Calvin Trillin is 80, and his career is now largely in the hands of the repackagers. Quite Enough of Calvin Trillin, an anthology of his wittier journalism and poetry, appeared in 2011. That same year, the University of Texas Press issued Trillin on Texas, a collection that seemed to me to be carving the brisket a bit thin — though not as thinly as Ecco has been slicing Charles Bukowski’s old work into new books with titles like On Cats and On Love. In terms of Bukowski, I’m holding out for “On Schlitz.”

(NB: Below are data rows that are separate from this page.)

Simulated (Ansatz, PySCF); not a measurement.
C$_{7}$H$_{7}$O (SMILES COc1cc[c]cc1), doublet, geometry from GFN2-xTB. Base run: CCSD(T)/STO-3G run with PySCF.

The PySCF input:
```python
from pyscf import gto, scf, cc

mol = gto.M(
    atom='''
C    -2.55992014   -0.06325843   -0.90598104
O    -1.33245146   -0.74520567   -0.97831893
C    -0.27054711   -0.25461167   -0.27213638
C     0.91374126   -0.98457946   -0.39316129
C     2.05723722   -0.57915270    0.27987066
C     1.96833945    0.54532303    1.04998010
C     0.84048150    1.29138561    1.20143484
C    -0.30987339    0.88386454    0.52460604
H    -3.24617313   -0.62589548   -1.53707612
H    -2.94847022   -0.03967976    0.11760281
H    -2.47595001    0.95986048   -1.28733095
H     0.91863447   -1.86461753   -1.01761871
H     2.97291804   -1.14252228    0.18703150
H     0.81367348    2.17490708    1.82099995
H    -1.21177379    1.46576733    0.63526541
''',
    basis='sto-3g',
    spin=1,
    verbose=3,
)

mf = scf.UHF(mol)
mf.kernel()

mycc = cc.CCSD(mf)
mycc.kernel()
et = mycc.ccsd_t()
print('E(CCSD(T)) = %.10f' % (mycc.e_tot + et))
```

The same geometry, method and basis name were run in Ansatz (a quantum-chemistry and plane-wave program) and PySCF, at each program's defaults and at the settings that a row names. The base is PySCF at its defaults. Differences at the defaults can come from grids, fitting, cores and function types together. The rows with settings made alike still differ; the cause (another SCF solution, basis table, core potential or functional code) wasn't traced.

Trillin’s new book is another raid on the archives of The New Yorker, where he has been on staff since 1963. It is titled Jackson, 1964: And Other Dispatches From Fifty Years of Reporting on Race in America. Not everything in it is top shelf. Some of the early articles are tentative and straightforwardly reportorial; Trillin was still finding his voice.
But everything in Jackson, 1964 resonates. The book builds, and the payoffs in some of its later pieces (the most recent is from 2008) are generous. The volume is more than a history lesson. The issues it considers — police shootings, voter suppression tactics, race-based acts of terrorism — seem taken from today’s headlines. We’ve come so far, yet we haven’t come very far at all.
This book appears at an interesting time. In April, Trillin got the gang-gong on Twitter after The New Yorker published one of his urbane and satirical poems, “Have They Run Out of Provinces Yet?” It poked fun at chasers of ethnic food trends, and read in part: “But then food from Szechuan came our way/Making Cantonese strictly passe.”
This doggerel was groan-inducing, as Trillin’s verse can be. (Groaning at his poems, oddly, has long been one of the pleasures of reading them.) But tone-deafness was mistaken, by those eager to be outraged, for racism and xenophobia. This hurt to watch. It wasn’t merely a poem that was being misunderstood. It was a career, one that has frequently been spent on the moral front lines.
One of the topics Trillin picks up in Jackson, 1964 is the difficulty he and other reporters had, in Mississippi, Alabama and elsewhere during the 1960s, in trying to maintain a semblance of professional detachment while reporting on the civil rights movement.
He tried, when he could, to play things down the middle. But he writes in his introduction, “I couldn’t pretend that we were covering a struggle in which all sides — the side that thought, for instance, that all American citizens had the right to vote and the side that thought that people acting on such a belief should have their houses burned down — had an equally compelling case to make.”
At a commemoration of the Freedom Rides 50 years after they occurred, Trillin realized that he’d been more of a participant than he’d thought at the time. “I greeted John Lewis, a sharecropper’s son who had grown up to be a congressman, more like an old comrade-in-arms than like someone I’d mentioned in a couple of articles,” he writes.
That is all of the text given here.